The fighting in Zabadani, a town near Damascus and the last rebel stronghold in the area, is part of the larger battle for control of the mountainous Qalamoun region, stretching from the Syrian capital to the border with Lebanon.
President Bashar Assad's forces, backed by Lebanese militant Hezbollah fighters, launched an offensive in Qalamoun in mid-November, ousting rebels from the area and cutting their supply routes from Lebanon.
According to the Britain-based Syrian Observatory for Human Rights, which gathers reports from opposition activists on the ground, the latest bout of clashes killed 14 rebels and an unknown number of soldiers. The Syrian government does not publicize its casualty figures in the 3-year-old conflict.
Rebels in the area have been firing mortars into the capital, the seat of Assad's government. While mortar attacks have subsided since the fall of two opposition strongholds in Qalamoun, rebels are still able to strike the heart of the capital and other cities.

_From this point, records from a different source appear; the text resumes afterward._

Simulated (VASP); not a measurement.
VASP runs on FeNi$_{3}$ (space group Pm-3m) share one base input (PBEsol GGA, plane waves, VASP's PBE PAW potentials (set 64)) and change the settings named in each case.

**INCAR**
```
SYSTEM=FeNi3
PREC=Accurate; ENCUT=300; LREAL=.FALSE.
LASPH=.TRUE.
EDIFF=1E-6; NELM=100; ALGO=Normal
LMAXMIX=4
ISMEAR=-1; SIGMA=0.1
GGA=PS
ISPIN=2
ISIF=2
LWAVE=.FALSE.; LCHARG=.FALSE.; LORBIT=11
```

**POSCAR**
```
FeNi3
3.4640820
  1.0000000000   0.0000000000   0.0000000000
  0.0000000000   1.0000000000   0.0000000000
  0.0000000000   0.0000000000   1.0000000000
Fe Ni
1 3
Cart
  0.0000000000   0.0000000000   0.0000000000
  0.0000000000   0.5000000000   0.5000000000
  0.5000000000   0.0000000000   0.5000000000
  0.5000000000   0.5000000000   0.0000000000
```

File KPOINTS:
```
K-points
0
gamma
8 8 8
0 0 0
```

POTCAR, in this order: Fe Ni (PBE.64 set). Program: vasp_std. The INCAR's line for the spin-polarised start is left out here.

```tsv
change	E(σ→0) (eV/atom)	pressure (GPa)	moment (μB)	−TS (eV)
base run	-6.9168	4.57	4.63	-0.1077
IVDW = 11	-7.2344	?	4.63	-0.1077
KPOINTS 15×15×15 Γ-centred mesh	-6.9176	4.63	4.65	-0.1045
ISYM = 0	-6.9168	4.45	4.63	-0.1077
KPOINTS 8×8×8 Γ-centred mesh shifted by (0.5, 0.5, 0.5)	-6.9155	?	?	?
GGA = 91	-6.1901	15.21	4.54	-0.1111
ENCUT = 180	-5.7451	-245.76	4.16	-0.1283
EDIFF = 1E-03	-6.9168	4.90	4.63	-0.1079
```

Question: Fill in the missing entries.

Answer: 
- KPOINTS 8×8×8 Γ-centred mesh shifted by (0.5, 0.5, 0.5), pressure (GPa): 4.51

Syrian state news agency SANA said mortar fire killed a man and wounded two teachers Thursday in central Damascus. Mortar fire in the town of Jaramana just outside the city killed a child and wounded 22 people, the agency said.
"The deliberate targeting of civilians is a war crime, and if carried out in a widespread or systematic way amounts to crimes against humanity," the group said. It called on the UN Security Council, which has been unable to stop the conflict in Syria, to impose an arms embargo on any groups implicated in systematic human rights abuses, including the Syrian government.